By 1982 Lorenz had access to operational ECMWF forecasts. He compared, over a 100-day period, the operational forecasts at different lead times with each other and with the verifying analyses. The methodology: take the day-$D$ analysis, compare it to the (D-1)-day forecast valid for day $D$, the (D-2)-day forecast, etc. This gives both an upper bound on predictability (perfect model, small initial error) and a lower bound (operational skill of the day).
Key finding (from Emanuel’s summary): “errors in the pressure field roughly 5 km above the surface doubled in about 2.5 days.” Lorenz warned, presciently, that as resolution improved, the doubling time would shrink, because higher-resolution models would resolve faster-growing small-scale errors. This implied an asymptotic plateau in forecast skill – the very thing Bauer, Thorpe and Brunet would later (2015, “The quiet revolution of NWP”, Nature) show had emerged in the 2010s as the curve of forecast skill flattened around day 9-10.
The 1982 paper also estimated: “predictions at least ten days ahead as skilful as predictions made seven days ahead appear to be possible” – this was the theoretical headroom that ECMWF eventually realised in the 2000s-2010s.
5. The 1972 AAAS talk: the butterfly metaphor
Where, when, was it actually delivered?
- Date: 29 December 1972. (Confirmed by the Gymportalen reprint, which puts “Presented before the American Association for the Advancement of Science, December 29, 1972” at the head of the talk text.)
- Venue: 139th meeting of the AAAS, Washington DC. Session was Section on Environmental Sciences (per Pielke’s substack); the session convener was meteorologist Philip Merilees (at NCAR at the time).
- Was it actually delivered, or only an abstract? It was delivered. The MIT Technology Review piece (2011, “When the Butterfly Effect Took Flight”) and Pielke’s substack both treat it as a delivered talk. The full text – about 1100 words – circulated in photocopies for decades and was reprinted as Appendix 1 of Lorenz’s 1993 The Essence of Chaos.
How the title got that title
The Wikipedia Butterfly effect entry quotes Lorenz himself: “when he failed to provide a title for a talk he was to present at the 139th meeting of the American Association for the Advancement of Science in 1972, Philip Merilees concocted ‘Does the flap of a butterfly’s wings in Brazil set off a tornado in Texas?’ as a title.” Merilees needed a title to print in the program; he could not reach Lorenz; he made one up.
So the title is Merilees, not Lorenz. The concept is Lorenz. The earlier-and-more-modest metaphor in Lorenz’s 1963 paper was the seagull:
One meteorologist remarked that if the theory were correct, one flap of a sea gull’s wings would be enough to alter the course of the weather forever. The controversy has not yet been settled, but the most recent evidence seems to favor the gulls.

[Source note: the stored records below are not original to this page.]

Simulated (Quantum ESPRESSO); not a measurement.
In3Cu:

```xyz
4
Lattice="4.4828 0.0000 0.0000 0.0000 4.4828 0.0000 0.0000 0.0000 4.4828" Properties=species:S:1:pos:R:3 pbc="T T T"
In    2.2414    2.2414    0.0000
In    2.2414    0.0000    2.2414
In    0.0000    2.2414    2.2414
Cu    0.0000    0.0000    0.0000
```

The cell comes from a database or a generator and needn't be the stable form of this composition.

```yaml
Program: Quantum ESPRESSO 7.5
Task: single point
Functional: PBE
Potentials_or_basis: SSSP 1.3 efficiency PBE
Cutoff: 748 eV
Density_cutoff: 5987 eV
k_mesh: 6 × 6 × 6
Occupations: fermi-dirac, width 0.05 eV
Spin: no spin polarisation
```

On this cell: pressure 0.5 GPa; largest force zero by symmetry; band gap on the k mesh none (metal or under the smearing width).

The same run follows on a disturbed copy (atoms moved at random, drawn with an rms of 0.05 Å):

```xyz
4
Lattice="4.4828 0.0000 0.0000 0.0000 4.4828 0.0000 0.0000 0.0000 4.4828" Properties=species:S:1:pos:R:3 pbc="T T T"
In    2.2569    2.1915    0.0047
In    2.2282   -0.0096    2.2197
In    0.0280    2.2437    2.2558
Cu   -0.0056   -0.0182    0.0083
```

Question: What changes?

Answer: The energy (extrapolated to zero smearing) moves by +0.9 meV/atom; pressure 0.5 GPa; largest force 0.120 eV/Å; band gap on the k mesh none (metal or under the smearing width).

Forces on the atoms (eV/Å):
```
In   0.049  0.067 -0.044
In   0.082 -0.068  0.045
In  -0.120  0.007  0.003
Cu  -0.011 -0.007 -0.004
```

(Lorenz 1963, p. 141, as quoted in Emanuel footnote 6.)
There is an even older lineage. Emanuel’s footnote 6 traces it further back to William S. Franklin’s 1898 grasshopper:
Long range detailed weather prediction is therefore impossible, and the only detailed prediction which is possible is the inference of the ultimate trend and character of a storm from observations of its early stages; and the accuracy of this prediction is subject to the condition that the flight of a grasshopper in Montana may turn a storm aside from Philadelphia to New York!
(Franklin, Phys. Rev. 6, 170-175.) So the “small-creature-changes-the-weather” trope predates Lorenz by 65 years.
Emanuel also credits Joseph Smagorinsky with first using the butterfly metaphor specifically (Smagorinsky 1969, “Problems and promises of deterministic extended range forecasting,” Bull. Amer. Meteorol. Soc. 50, 286-311) – so the butterfly may have travelled from Smagorinsky to Merilees to the talk title before Lorenz delivered it. This is a tangled provenance and worth noting in the post.
The talk’s actual content
The full text is brief. Two propositions open it:
If a single flap of a butterfly’s wing can be instrumental in generating a tornado, so also can all the previous and subsequent flaps of its wings, as can the flaps of the wings of millions of other butterflies, not to mention the activities of innumerable more powerful creatures, including our own species.
If the flap of a butterfly’s wings can be instrumental in generating a tornado, it can equally well be instrumental in preventing a tornado.
The technical reformulation: “is the behavior of the atmosphere unstable with respect to perturbations of small amplitude?”
The talk’s four numbered findings are essentially a summary of Lorenz 1969:
- Coarse-structure errors double in about three days; halving observation error buys roughly three more days of useful forecast.
- Fine-structure errors (cloud-position scale) double in hours or less.
- Fine-structure errors cascade upscale into coarse structure, capping useful prediction regardless of fine-scale observation density. “The hopes for predicting two weeks or more in advance are thus greatly diminished.”
- Certain temporally-averaged quantities (weekly average temperature, weekly total rainfall) may still be predictable beyond the deterministic limit – foreshadowing modern S2S (sub-seasonal to seasonal) prediction.
Closing line, with a nod to the Global Atmospheric Research Programme (GARP):
It is to the ultimate purpose of making not exact forecasts but the best forecasts which the atmosphere is willing to have us make that the Global Atmospheric Research Program is dedicated.
This is the only place in Lorenz’s published work where the operational implication is spelled out for a general audience: the project of weather forecasting is not the project of perfect prediction, but of “the best forecasts the atmosphere is willing to have us make.” A useful phrase to quote.
6. The other key Lorenz papers (less famous, equally important)
1955: Available potential energy
Lorenz, E. N., 1955: Available potential energy and the maintenance of the general circulation. Tellus, 7, 157-167.
Defined APE as the difference between the total potential energy of an atmospheric state and the minimum total potential energy attainable under any adiabatic redistribution of mass. Margules (1903) had introduced the idea for an isolated mass; Lorenz generalised it to a planetary fluid. APE vanishes when the density stratification is horizontal and stable everywhere; otherwise it is positive and approximately equal to a weighted vertical average of the horizontal variance of potential temperature.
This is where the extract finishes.